Bombliss, also known as Tetris Blast in the US, is a Tetris variant where some blocks have bombs in them, and clearing a row containing a bomb causes it to explode, erasing blocks in the explosion and causing any connected components in midair to cascade down, potentially creating a chain reaction. The objective is to clear all the blocks on the screen.
Contest Mode consists of 30 levels, each of which starts with a preset board. The objective is to clear all the blocks on the board.
Note that there is already a published movie for the sequel (
https://tasvideos.org/2241M ), but it has completely different levels, so I believe this is worthy of a separate movie.
The power of the explosion is (number of lines formed simultaneously) + (number of previous hits in the chain reaction). The higher the power, the bigger the explosion, with high powers giving a score bonus:
Power | Rows | Columns | Score |
---|
1 | 1 | 7 | 0 |
2 | 3 | 7 | 0 |
3 | 5 | 7 | 0 |
4 | 7 | 7 | +2 |
5 | 9 | 9 | +4 |
6 | 9 | 9 | +10 |
7 | 11 | 11 | +20 |
8 | 11 | 11 | +30 |
9 | 13 | 13 | +50 |
10 | 13 | 13 | +100 |
Explosions are always centered at the bomb.

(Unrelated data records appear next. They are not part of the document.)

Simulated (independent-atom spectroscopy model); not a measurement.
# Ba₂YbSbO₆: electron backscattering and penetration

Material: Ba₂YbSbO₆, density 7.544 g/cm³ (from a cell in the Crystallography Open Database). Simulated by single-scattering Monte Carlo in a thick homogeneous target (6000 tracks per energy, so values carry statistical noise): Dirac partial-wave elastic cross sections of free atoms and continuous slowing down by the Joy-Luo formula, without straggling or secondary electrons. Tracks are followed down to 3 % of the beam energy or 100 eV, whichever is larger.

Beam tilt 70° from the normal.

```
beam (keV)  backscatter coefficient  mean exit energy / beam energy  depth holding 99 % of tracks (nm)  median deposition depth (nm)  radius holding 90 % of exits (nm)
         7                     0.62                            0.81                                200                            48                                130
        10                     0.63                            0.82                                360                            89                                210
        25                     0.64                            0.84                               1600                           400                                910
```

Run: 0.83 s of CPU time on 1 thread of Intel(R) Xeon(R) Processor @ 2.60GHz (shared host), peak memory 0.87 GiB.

Putting 4 bombs in a 2x2 square causes them to fuse together into a big bomb, which always explodes in a 10x10 square. However, the game checks for fusions after checking for detonation, so creating a 2x2 square while simultaneously completing either of the lines it occupies won't get you a big bomb before it blows up. If there are multiple possibilities for a 2x2 big bomb (e.g. a 3x2 rectangle of small bombs) then the game fuses the highest 2x2 possible, with ties within the same rows broken in favor of the leftmost square. Creating a big bomb also adds 1 point to your score for the level.
The results screen at the end of each level takes 2 frame per point -- 1 frame per point to tally up your score for the level, then another 1 frame per point to add it to your total score. This is the source of several speed/entertainment tradeoffs throughout the run, where I use a more impressive-looking strat that scores higher due to the score bonus for high-power explosions, losing time at the results screen.
Note that beating the game unlocks a new set of levels, numbered 31-60, but these are identical to 1-30 except all bombs on the intial boards are replaced with regular blocks, the blocks seem to fall faster, and the RNG appears to be more biased towards pentominoes. Since the strats to clear these boards would be mostly identical to 1-30, and the ending appears to be identical, there is probably not much entertainment value in TASing the second set of levels.
Luck Manipulation
The RNG appears to pick up entropy through controller input on every non-lag frame, so extraneous button pushes that do nothing or cause a failed rotation are used to manipulate luck, as well as holding buttons longer than necessary.
I'll only write comments for levels that were particularly cool, fun, or frustrating to optimize behind the scenes, or levels that have some non-obvious things going on.
The first speed/entertainment trade-off here is inputting "TAS" as the initials instead of "A" or "AAA". The menu has an 11-frame cooldown after each processed input before it'll accept another input, so this loses about 2 seconds.
Level 2
It's possible to clear this level in 3 pieces with a score of 97 by putting an O in the center with the bomb on the bottom, and an L or J on each side to clear row 4, causing the O to cascade down and make a power 2 explosion that hits the big bomb. But the cascade animation is slower than the bomb fusion animation, so I went with the faster strat.
Level 7
The probably dev-intended strat is to complete the big bomb, then put a bomb in row 5 column 5, detonate it, and let the 3 blocks on the left cascade down to detonate the big bomb. But the cascade animation is slower than just creating our own big bomb above it.
Unfortunately I lose 70 frames by accident at the results screen due to a mistake I made while trying to manipulate luck for the first piece of level 8, but I didn't notice the error until I had finished the entire run, and my attempts to fix this error led to massive RNG desyncs for the rest of the run.
Level 10
This is the first speed/entertainment trade-off in the actual gameplay itself, menus notwithstanding. It's possible to do this level a couple seconds faster by leaving holes in the rectangle I build in the top center, but this strat is much more impressive, despite losing a couple seconds.
Level 11
This was a royal pain to luck-manipulate, since there are exactly 2 pieces that allow this 2-drop strat, and they both need a pentomino with the bomb in a specific spot. I had to delay pressing A by 1 frame on the level 10 results screen to find a way to luck-manipulate the piece I need.
Level 15
Speed/entertainment trade-off #2: This level also has some leeway for holes, but the perfect 9-by-10 rectangle looks so much cooler.
Level 18
Speed/entertainment trade-off #3: Filling in row 8 is slower by about a second but looks more impressive.
Level 25
Speed/entertainment trade-off #4: Pre-building the second explosion isn't necessary, but looks cooler. It finishes the level only a couple frames slower, but it scores 50 points higher and thus loses 100 frames at the results screen.